The Banker: Global Bank of the Year 2018

Content first published by The Banker on 30 November 2018

DBS Bank’s journey to becoming this year’s overall Bank of the Year is the culmination of a process that started back in 2014. Embarking on its digital transformation programme, the bank outlined how it was to become a truly digital bank in a way not yet attempted by other institutions. Where other banks are beginning their digitisation process, DBS is already well on its way.

This has required innovative thinking and approval from the very top of the business. The bank decided to take the approach of a tech company, choosing to move its business away from storing information in data centres to using the cloud. By the end of 2017, 66% of the bank’s applications were cloud-ready.

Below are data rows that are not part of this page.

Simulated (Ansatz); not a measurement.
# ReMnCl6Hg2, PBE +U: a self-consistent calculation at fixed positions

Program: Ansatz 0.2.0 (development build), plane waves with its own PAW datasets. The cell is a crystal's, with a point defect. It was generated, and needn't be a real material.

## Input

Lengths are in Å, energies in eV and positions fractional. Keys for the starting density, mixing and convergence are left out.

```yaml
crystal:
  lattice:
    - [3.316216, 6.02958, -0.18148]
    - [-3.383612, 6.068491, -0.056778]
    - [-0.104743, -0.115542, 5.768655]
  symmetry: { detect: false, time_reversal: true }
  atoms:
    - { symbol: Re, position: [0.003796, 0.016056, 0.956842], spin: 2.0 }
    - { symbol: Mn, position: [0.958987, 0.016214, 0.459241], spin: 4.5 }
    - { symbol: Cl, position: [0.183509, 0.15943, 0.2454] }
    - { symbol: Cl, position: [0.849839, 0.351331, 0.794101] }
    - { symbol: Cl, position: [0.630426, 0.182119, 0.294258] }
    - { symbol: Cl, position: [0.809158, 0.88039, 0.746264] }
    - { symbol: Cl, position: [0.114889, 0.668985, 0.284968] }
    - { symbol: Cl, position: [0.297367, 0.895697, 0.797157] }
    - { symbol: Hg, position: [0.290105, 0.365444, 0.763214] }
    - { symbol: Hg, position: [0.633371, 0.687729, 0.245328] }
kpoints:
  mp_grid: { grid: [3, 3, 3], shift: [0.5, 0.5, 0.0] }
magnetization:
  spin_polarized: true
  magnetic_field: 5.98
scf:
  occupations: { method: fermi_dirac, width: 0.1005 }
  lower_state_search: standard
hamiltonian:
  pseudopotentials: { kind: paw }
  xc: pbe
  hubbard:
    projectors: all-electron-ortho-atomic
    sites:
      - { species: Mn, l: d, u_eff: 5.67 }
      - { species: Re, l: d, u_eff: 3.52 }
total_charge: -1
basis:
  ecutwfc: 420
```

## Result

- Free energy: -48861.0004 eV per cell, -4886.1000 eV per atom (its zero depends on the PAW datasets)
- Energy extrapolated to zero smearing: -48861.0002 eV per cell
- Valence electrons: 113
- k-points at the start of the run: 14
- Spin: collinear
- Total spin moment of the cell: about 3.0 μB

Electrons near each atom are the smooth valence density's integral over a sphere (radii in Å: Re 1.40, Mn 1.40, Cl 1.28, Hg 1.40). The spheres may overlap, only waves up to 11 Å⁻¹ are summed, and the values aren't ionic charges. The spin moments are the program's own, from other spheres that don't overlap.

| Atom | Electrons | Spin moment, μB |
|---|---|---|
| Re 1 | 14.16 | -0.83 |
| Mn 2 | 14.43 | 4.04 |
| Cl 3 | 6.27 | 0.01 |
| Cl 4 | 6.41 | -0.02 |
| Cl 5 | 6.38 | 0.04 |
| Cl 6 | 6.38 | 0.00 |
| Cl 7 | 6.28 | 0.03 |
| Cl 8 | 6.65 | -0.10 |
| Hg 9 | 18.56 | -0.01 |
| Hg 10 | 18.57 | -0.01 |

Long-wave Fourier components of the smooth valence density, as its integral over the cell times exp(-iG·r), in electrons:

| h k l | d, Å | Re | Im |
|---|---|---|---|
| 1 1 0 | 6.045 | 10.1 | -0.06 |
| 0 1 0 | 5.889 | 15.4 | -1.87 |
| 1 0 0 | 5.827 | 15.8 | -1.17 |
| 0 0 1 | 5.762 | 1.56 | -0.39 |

Changing the culture within in the bank was recognised as being crucial to make digitisation a success. The bank has encouraged its staff to embrace the start-up mindset and carry out experiments to test out innovations. More than 1000 experiments have now been tried out to find possible future developments.

Piyush Gupta, CEO of DBS Group, believes the way the bank has rethought its approach to business is the key to its success. “Over the past four years, we’ve set out to reimagine banking: being digital to the core, embracing journey thinking and becoming more start-up-like,” he says. “We’ve also focused on delivering higher shareholder returns, and being top of class for customer and employee satisfaction. We’re honoured that these efforts have culminated in DBS being recognised as the world’s best bank.”

Part of the strength of DBS comes from its openness to working with external partners. In November 2017, DBS launched its application programming interface (API) developer platform. By opening up its APIs to fintechs, corporates and software developers, customers are enjoying greater convenience when it comes to transferring funds, making realtime payments and even earning rewards.

And to ensure that these services work as smoothly as possible, DBS allows access to its API team to help troubleshoot problems. The bank launched its References Apps tool that simulates how different APIs will interact and devise solutions to give a seamless experience as customers move between software providers.

The move to digital has brought more benefits than just making the bank look like it is keeping up with the latest technology trends. The bank has assessed the data to identify the impact that digitisation has on its bottom line, and it has found some interesting results.

The data showed that, compared with a traditional banking customer, digital customers bring in twice the loan income and 3.6 times higher investment balances. Digital customers are more engaged, conducting 16 times more transactions. Furthermore, the cost of acquiring a digital customer is 57% of the cost onboarding a traditional customer.

As well as increased revenues in the consumer business, DBS has enjoyed a period of financial success, recording higher return on equity over the past year. With the bank’s newly developed businesses such as wealth management and cash management coming into their own, in the first half of 2018 the bank saw return on equity rise to 12.5%. DBS forecasts in the future this could increase to 13%, a total that will see the bank among the some of the most developed banks in the international market.